Salesforce.com extended Lee Brotherston's original work into a project called JA3, and open-sourced it. JA3 included some excellent updates, including support for TLS1.3 and GREASE protocol extensions, plus integrations with tools like Zeek/Bro and a bunch of other open source and commercial products. But most important, Lee's version included a data set of fingerprint-to-user-agent matches that hasn't really been maintained for a while. JA3, however, offers a much larger, and more current, crowd-sourced data set.

TL;DR

TLS fingerprinting is a methodology for uniquely identifying a client (user-agent) by virtue of examining a TLS Client Hello message for patterns that are particular to that user-agent. In any given TLS Client Hello message, the client will send a TLS version, a number of supported ciphers, a number of extensions, a number of elliptic curves, and curve point formats, and in a specific order. This pattern (how many elements and what order) has been found to be somewhat unique among the various user-agents (i.e. different browsers running in different OS's, non-browser Internet apps, malware command-and-control agents, etc.). It is possible then, to use this information in a few ways. Here are a few example use cases where I've personally witnessed its use over the last few years:

To attempt positive identification of user agents to control some process flow. For example, in a SSL visibility use case where SSL Orchestrator is deployed to decrypt and inspect outbound traffic, but devices may exist in the environment that aren't controlled by the organization and thus don't have the local issuing CA certificate installed. A version of TLS fingerprinting can be deployed to whitelist the known assets for decryption and inspection. It's important to understand here that TLS fingerprinting isn't (can't be) a 100%-reliable fingerprinting option. Clients can change the type and order of ciphers and extensions they use to mask their signature. But for identification of corporate-owned assets, this method can still be quite effective. It's also been highly useful at identifying malware command-and-control (C2) agents, which is exactly how some of the aforementioned JA3 integrated tools use it.

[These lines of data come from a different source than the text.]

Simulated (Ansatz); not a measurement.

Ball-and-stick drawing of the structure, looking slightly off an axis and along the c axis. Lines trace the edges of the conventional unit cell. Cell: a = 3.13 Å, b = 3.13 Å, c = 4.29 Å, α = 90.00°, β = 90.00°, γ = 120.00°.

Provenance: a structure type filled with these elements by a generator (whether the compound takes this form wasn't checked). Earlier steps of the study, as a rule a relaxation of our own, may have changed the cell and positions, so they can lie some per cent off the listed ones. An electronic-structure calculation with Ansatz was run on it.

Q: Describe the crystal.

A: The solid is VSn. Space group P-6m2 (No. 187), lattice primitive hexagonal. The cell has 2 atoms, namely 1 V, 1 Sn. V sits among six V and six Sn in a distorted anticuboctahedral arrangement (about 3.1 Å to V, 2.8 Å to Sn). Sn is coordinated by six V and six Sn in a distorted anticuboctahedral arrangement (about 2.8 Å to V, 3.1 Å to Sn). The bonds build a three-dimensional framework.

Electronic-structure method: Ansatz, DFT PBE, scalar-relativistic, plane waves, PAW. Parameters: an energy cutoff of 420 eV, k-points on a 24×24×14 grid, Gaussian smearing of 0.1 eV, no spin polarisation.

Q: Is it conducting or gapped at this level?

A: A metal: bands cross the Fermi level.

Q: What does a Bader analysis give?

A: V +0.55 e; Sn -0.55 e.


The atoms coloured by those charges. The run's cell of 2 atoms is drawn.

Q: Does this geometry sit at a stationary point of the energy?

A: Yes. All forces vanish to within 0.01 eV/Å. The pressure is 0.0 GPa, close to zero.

To uniquely identify a specific client (not the user-agent). As mentioned above, positive identification of a user-agent isn't 100% reliable. But, sometimes just having a hash of these unique signature properties is enough to isolate one potentially malicious client from another. And this, as it turns out, is how some of the other JA3 integrated tools use TLS fingerprint signatures. It doesn't matter if the client changes TLS properties to mask user-agent fingerprinting, as the hash of its current TLS signature is enough to identify and track it through its journey of destruction.

This article provides a few updates

First and foremost, it fixes the iRule validation issues in the original article for BIG-IP 14 and higher.

Our security heroes over in F5 SIRT created a JA3 version of this iRule that returns the JA3 version of the fingerprint hash. I've updated that JA3 code some more to include an option to search the crowd-sourced user-agent data set.

So without further ado...

TLS Fingerprinting Update

I'll ask that you refer to the original article for information on collecting the user-agent data and converting to a data group, as that hasn't changed. Otherwise, the relevant iRule code change is here in the updated Library-Rule:

## Library-Rule

## TLS Fingerprint Procedure #################
## 
## Author: Kevin Stewart, Original (12/2016), Update(09/2020)
## Derived from Lee Brotherston's "tls-fingerprinting" project @ https://github.com/LeeBrotherston/tls-fingerprinting
## Purpose: to identify the user agent based on unique characteristics of the TLS ClientHello message
## Input: 
##      Full TCP payload collected in CLIENT_DATA event of a TLS handshake ClientHello message
##      Record length (rlen)
##      TLS outer version (outer)
##      TLS inner version (inner)
##      Client IP
##      Server IP
##
## ## Update v2 to remove TCL errors from original code, and add code to return FP string, fp hash, or user-agent lookup
##############################################
proc fingerprintTLS { payload rlen outer inner clientip serverip } {
    
    ## user-defined: enable logging
    set debug 0
    
    ## user-defined: enable 
    ## - fingerprint string return      ("fp")
    ## - fingerprint md5 hash return    ("fphash")
    ## - user-agent lookup result       ("ua")
    set proc_return "fp"


    ## The first 43 bytes of a ClientHello message are the record type, TLS versions, some length values and the
    ## handshake type. We should already know this stuff from the calling iRule. We're also going to be walking the
    ## packet, so the field_offset variable will be used to track where we are.
    set field_offset 43

    ## The first value in the payload after the offset is the session ID, which may be empty. Grab the session ID length
    ## value and move the field_offset variable that many bytes forward to skip it.
    binary scan ${payload} @${field_offset}c sessID_len
    set field_offset [expr {${field_offset} + 1 + ${sessID_len}}]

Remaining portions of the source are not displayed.